Centro-matic: All the Falsest Hearts Can Try

Centro-matic
All the Falsest Hearts Can Try
Quality Park
2000-05-09

Some musicians can pull off having a terrible singing voice and still manage to have successful careers (and Bob Dylan isn’t the only one). Many of these artists have unique voices, ones that make bad singing a particular art. But then there are voices that are so annoying that it’s painful. You can admire the chutzpah of the singer who even finds the courage to screech through an entire set of songs, but eventually you have to get up and leave just to give your ears a rest.

Centro-matic’s album, All the Falsest Hearts Can Try, is difficult to sit through for this very reason. The sheer bravery of making music this strained is impressive, but not impressive enough to make it worth a listen. The worst part about the compositions here is that they are deliberately bad. Or perhaps bad is the wrong word…deliberately irritating. These songs are deliberately irritating in order to make them more interesting, which really only makes the irritating qualities more pretentious. A good example is the plunking piano tune “Saving a Free Sea,” where the vocalist adopts a lazy nasal tone to sing a ballad. Bad enough as it is, Centro-matic compounds it superimposing the same vocal lines sung through a fuzzy megaphone effect.

The best way I can describe this album is by comparison. If you took the Eels, removed the sweetly-strained-but-melodic voice of E and the musical control with an effects board, you’d be close. You’d also have to mix in a heavy dose of old Replacements tunes. Keep in mind some kind of basement recorded Radiohead. Make sure the lead singer has an affinity to Kurt Cobain’s nasal drawl. Beat firmly but slowly, and…voila!…the mix for Centro-matic cookies.

I’m almost left with the impression of a band who received a recording contract and decided they were going to make a big joke out it. Band member Matt Pence has both recording and mixing duties. The band self-produced the disc as well. There’s an admirable quality that the band has in its willingness to take risks, but they usually miss the mark. Distortion and feedback are spread throughout the tracks with little regard for musicality. In fact, on songs like “Magic Cyclops,” it peaks into high pitches that overpower the rest of the music and warp the pop potential of the songs. “Huge in Every City” is as ambitious as a prog rock song, but features a repetitive middle that grates on the ears before climbing into a rising action that builds and builds until the edifice topples at the end of the song.

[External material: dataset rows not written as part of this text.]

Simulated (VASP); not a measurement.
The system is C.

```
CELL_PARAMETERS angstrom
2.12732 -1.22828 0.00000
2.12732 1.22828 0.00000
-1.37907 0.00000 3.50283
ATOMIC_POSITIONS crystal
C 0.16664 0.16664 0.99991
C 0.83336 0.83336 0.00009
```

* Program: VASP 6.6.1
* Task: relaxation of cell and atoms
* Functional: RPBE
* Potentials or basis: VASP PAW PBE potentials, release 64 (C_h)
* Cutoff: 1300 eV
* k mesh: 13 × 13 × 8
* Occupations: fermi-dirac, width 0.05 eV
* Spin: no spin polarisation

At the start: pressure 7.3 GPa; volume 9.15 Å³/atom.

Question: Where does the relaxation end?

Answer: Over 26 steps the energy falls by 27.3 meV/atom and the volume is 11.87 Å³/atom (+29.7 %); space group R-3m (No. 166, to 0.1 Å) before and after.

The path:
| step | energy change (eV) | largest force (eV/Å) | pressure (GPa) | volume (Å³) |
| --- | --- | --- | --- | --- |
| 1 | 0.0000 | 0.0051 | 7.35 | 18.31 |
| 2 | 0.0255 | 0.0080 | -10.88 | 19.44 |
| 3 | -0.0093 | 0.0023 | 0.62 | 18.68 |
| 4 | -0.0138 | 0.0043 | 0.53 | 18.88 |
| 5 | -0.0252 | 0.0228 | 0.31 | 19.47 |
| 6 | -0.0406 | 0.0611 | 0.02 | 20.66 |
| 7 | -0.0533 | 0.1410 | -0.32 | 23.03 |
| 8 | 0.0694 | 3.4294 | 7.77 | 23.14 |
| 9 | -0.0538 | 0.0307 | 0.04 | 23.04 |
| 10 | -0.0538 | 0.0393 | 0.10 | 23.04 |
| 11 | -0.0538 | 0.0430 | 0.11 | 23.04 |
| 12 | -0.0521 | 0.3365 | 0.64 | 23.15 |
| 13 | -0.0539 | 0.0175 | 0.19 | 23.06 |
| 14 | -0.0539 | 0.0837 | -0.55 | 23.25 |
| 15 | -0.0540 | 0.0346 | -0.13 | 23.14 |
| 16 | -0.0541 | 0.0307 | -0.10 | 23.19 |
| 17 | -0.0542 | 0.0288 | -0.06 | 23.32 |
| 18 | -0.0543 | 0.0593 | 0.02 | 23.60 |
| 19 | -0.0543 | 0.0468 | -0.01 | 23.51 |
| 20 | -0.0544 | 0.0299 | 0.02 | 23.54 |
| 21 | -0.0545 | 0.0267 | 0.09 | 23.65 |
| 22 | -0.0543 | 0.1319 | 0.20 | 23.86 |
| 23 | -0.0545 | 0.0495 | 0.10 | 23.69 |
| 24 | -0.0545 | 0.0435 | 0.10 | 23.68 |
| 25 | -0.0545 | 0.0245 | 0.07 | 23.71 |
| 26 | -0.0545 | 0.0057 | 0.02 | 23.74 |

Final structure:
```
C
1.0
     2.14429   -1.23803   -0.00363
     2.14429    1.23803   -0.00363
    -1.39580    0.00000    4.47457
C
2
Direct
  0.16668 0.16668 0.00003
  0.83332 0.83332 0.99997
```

There’s a certain cheekiness that belies the serious nature of the songs, and the experiments in sound, both with instruments and structures, are certainly noticeable and draw the ear. You can almost peel the layers of the eight or 24 track recorder apart one by one. Rather than an ambient album of found sounds, this is more like a pop rock album made up of found rhythms, beats, chords, and instrumental noises and then pasted them all together in a deliberately artificial manner, ignoring all conventions of structure. But they can’t pull it off. This isn’t good headphone music because it would probably make your ears bleed and relies on textured volume effects. It’s not good home stereo music because there would be too much temptation to simply leave the room to get away from it. It would annoy the hell out of a party and cause thrown beer bottles if played live. The horrible dying guitar that closes the album is enough to seal its fate as garbage.